Tips for Facilitating a Meeting Between Two Groups by Joan Lloyd
I've been asked to facilitate a meeting between two groups who need to get on the same page and I could use your advice. They are going to have to merge services and they aren't happy about it. There are several aggressive people on both sides. There are 12 people all together.
I am a "neutral party" and I have been asked to get these groups to work together to make this new structure work.
Some of my questions are: how do I make the meetings civil? What if someone gets out of line—do I ask him to leave? What if they refuse to work together? I have a decent amount of trust from both sides but not a lot of facilitation experience.
Do you have any advice?
You will need to manage three parts of the meeting: the content (the subjects you talk about); the process (how the meeting is structured); and the group dynamics (how people treat each other). These three components are a lot to juggle all at once but these facilitation tips may help:
- Ask a senior leader to kick off the first session with a clear charter of why the change needs to be made. The leader can set the tone of collaboration and make it clear that they have an opportunity to create their own future, and the status quo isn't an option.
- If possible, meet with all stakeholders in advance, to hear their perspectives but don't take sides. Ask each person to commit to an open, honest discussion and positive outcome.
- Set some ground rules and ask the group to add others as needed. They will help you stay on track, keep order and make the dynamics safe. Some samples are:
- Balanced participation
- Listen to and respect everyone's opinion
- What is said here, stays here, unless otherwise agreed to
- Silence means you agree (No "meetings after the meeting." Get it on the table.)

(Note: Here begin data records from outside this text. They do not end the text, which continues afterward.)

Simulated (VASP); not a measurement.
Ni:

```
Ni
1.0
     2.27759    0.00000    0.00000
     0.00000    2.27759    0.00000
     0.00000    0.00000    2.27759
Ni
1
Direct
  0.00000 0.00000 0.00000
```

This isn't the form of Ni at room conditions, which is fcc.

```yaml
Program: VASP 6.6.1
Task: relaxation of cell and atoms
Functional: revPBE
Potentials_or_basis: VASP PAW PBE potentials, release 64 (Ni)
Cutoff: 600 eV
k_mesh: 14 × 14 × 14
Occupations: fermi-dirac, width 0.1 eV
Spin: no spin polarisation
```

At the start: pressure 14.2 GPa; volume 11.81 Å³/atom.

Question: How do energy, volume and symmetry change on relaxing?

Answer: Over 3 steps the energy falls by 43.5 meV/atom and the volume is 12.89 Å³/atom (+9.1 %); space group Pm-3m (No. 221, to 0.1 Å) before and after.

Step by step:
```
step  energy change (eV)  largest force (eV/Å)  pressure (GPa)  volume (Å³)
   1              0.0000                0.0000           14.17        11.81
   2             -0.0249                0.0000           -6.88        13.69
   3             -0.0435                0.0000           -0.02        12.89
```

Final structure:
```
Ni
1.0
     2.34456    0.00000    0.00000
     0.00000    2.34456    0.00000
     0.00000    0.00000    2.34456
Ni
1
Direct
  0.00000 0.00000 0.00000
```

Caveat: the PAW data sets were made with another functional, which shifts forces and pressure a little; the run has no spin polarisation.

- Attack issues not people
- Be present—be on time, attend all sessions, no cell phones, PDA's etc.
- Limit side conversations
- Stay focused on the common goal—not personal, vested interests
- Come prepared with a process outline for each meeting. Invite the group to help you with designing the process as you go. If they own it, they will follow it. For example, here are some ideas for how to structure your first meeting:
- Senior leader kickoff—why are we here and what do we have to accomplish?
- Discuss proposed ground rules and modify if needed.
- Lists the advantages of combining forces.
- What would an ideal outcome look like? Discuss and list criteria we need to meet ("Must Have" and "Would Like" lists).
- Identify the barriers/pitfalls we need to overcome in order to reach the desired outcome. (This will provide ideas for future agenda items and meeting formats.)
- Keep a watchful eye on the way the group process and group dynamics are working. Don't get sucked into the content or the group process/dynamics will get away from you.
- Be a friendly task master. They want you to keep things moving so don't let the meeting wander. Use a "parking lot" for issues that can be discussed later. If you don't, the group will feel frustrated because they haven't accomplished anything. If you're not sure (such as if the topic has strayed too far), ask them. They will tell you and self correct.
- Don't tolerate a violation of the groundrules—particularly disrespectful behavior. They are counting on you to do this and will respect you for it. Gentle reminders are usually all that's needed. If someone is continually out of line, talk to him outside the meeting.
- Keep them participating. If someone is doing all the talking, say, "What do the rest of you think?" Or, jump in with a process such as getting them into small work groups and reporting back, or going around the room to weigh in on an issue, or brainstorming solution ideas.
- Don't kick anyone out of the group. It will polarize the participants and become a huge distraction. It may even cause a mutiny.
- Listen to your "gut." If you are feeling something, chances are, they are too. Wait for a few minutes and carefully observe what is going on and then say it out loud, using neutral words. For example, "We have spent the last 15 minutes talking about x. We have only 10 minutes left. How do you want to use the rest of the meeting?"
It probably seems like a lot to think about all at once. The good news is if you engage the group as "co-facilitators" they will help you. It is in their best interest to have productive meetings and a good outcome.